Helios, based in Israel, discovered the new method while developing an approach to generate oxygen from regolith, the rocky covering on the moon. They were focused on developing this approach because the expense of transporting oxygen to the moon from Earth is one of the biggest challenges to moon landing.


On Earth, the simplest way to separate oxygen from iron oxide is to use carbon, which creates vast pollution. However, because there’s little carbon on the moon, the team “needed to throw everything out and come up with a completely new concept,” Geifman said.


For proprietary reasons, the startup declined to describe the details of the chemical process that happens in its new reactor to, however, at its core, the approach substitutes another material for carbon. As they began testing it to produce oxygen, Geifman and his team realized that they were also producing a lot of iron: 10 times more than they originally estimated. Another process was going on inside the reactor.

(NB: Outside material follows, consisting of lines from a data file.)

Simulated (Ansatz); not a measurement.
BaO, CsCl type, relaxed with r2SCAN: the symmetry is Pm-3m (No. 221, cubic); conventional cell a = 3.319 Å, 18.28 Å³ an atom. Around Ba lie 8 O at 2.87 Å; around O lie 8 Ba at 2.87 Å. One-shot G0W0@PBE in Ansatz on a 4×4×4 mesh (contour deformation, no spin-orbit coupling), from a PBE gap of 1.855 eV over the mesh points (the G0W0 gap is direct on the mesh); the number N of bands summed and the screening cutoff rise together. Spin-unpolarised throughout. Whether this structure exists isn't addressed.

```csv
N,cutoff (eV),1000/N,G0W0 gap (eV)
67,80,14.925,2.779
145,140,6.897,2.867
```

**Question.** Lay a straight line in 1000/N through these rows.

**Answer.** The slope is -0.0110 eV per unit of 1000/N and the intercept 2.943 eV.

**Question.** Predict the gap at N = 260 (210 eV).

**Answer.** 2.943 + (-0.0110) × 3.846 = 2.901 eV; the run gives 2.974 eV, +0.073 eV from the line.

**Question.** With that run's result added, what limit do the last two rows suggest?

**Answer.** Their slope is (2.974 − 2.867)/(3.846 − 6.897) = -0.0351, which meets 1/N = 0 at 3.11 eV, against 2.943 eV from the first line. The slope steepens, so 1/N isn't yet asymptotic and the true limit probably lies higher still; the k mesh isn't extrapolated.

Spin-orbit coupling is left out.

“I think we disassembled and reassembled the furnace 20 times to try and understand what was going on,” Geifman told Fast Company.

After realizing their approach was an efficient way to produce iron, they reached out to experts in the steel industry. To their surprise, their technique was completely novel. It eliminates direct emissions, uses half of the energy of the typical burning process, and significantly cuts fossil fuel emissions used in the equipment.


Less expensive than green hydrogen methods, the process developed by Helios can happen inside a direct reduction iron (DRI) furnace, a type of equipment that many steelmakers already have. As reported by Fast Company, if the equipment is converted to use clean energy, emissions can drop to zero. While using hydrogen in steel can’t completely eliminate emissions, it reduces them by as much as 90%. Thus, despite its exorbitance, it can still be helpful.


Like the hydrogen-approach Swedish companies, Helios plans to demonstrate its technology at a larger scale and begin building pilot plants. Their funding comes from At One Ventures, a VC firm founded by former Google X leader Tom Chi. Simultaneously, they are preparing the tech to be used in lunar missions over the next two years, and are preparing to work with some of the biggest steel producers in the world.


Steel is one of the most important and challenging industries to decarbonize. The world may be built by steel, but increasingly, companies are showing that it doesn’t have to run on carbon.